Are semantic technologies ready for commercial use?

Hi, I would like to introduce myself. I'm student and thesis of my work is to prove that semantic technologies are ready for commercial use. I create this analysis in cooperation with one company which is interested in the technology, but it's necessary for sem. technologies to be competitive.

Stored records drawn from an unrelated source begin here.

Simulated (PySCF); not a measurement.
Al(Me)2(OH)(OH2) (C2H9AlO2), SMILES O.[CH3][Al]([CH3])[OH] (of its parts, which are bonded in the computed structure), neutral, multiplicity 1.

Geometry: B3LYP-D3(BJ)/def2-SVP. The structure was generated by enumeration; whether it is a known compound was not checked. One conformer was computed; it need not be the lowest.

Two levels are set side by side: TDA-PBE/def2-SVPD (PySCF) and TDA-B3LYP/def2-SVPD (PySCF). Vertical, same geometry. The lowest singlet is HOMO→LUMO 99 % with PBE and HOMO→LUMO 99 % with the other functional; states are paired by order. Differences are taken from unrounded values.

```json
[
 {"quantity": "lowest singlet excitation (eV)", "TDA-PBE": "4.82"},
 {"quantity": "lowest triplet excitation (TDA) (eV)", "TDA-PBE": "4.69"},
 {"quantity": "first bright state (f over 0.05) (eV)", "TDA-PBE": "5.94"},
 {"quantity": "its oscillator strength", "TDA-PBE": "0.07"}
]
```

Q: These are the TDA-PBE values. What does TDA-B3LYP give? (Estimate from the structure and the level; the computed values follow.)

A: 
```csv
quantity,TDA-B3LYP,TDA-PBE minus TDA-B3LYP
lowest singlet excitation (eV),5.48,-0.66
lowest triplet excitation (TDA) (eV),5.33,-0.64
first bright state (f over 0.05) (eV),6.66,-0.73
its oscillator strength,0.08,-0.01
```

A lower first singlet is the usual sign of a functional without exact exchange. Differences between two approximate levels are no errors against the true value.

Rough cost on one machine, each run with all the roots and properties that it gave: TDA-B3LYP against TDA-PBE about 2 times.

Therefore, please compare the technology with other technologies which are used nowadays( performance,effectivity, stability, fast development and price of eg. relation databases(Oracle, MS SQL), Casandra.. in comparison to Semantic databases etc. I know about many scientific products (DBPedia) and also some small business products( small in means that maybe only 1% of the product run on semantic technologies and the rest is still old fashioned one). I want to realize whether the uninterest in the semantic technologies is because of low maturity and big performance issue or because of lack of knowledge of programmers. The company wants to create systems based on semantic technologies but from the bottom. Not just the part of system ( e.g. only FOAF), but the whole data structure and everything around. Maybe it will be bit restrictive but company already choose OWLIM to work with therefore any experience is appreciated. Have on mind that the main comodity for the company is money! They need 100% stable system which can handle millions of triples, thousands of requests per day + some basic reasoning(espacially forward inferencing - therefore OWLIM) and development have to be fast enough + added value for customer which will give company advantage on market. Simply it has to have equal or better ratio than current products/technologies. Thank you for answers, Marek

Edit: Probably I have to be more specific, because this discussion is going into way I didn't mean to go.

  1. You are mentioning publishing RDF data on web but it was NOT my point. According my quick research majority of webpages don't provide RDF data. Maybe in future they will be, but now they don't.
  2. According to me, SW has two major advantages over relation database systems - ease of integration and reasoning which can bring added value to stored data but... there are some issues(mentioning later)
  3. You can do reasoning over data which is big advantage of SW, but if you try LUBM 1000 reasoning with OWL2-RL ruleset you will see what I'm talking about.(hours of reasoning on average machine) I know it is just generic test and you don't need to use OWL2-RL ruleset, but as some measurment it serves well.
  4. Integration is really faster and better, but if I will have to spend hours of optimization to let things run fast, is it worth it?
  5. Maturity - e.g. I ran SPARQL query SELECT COUNT() WHERE { conditions }, it returns number 12000. Then I ran INSERT someTriple WHERE { sameCondition } and I checked it with SELECT COUNT() WHERE { someTriple } and it return 11800. Why 200 triples didn't INSERT when the condition of inserting is the same as condition of counting? Bug.
  6. Maturity - Using MINUS in sparql takes absolutely insane time
  7. Sesame Console on Java 7? I can't run it.
  8. According to standard there were more ways how to do some query, but only few worked correctly ...etc.
  9. I'm mentioning only wrong experience on purpose. Just to explain that these basic features of the technology still don't behave absolutely bug-free. I DO NOT say everything is buggy, unstable etc. This is just opposite view of some comments which seems to me as if everything is fine with the technology and I'm the wrong which is asking such question.

Maybe it seems so but I'm NOT against technology. (I'm doing it because I truly like the way SW works ) I just want to point out some things and start productive discussion about the topic. Pls, don't consider it as flamewar, but as productive discussion with all pros and cons with some conclusion. Thank you for all answers (especially Signified's and database_animal's answer)

Here are my thoughts.

I think SPARQL 1.1 was a necessary step for semantic web commercialization. Before 1.1, a SQL developer could easily look at SPARQL as being hopelessly inferior to SQL. Now that's not the case.

Compared to relational products, I think native triple stores are relatively strong for "data warehousing" applications and weak for OLTP. I work with billion-triple data sets, and if I wasn't doing batch processing and bulk loading I just wouldn't be able to do the stuff that I'm doing.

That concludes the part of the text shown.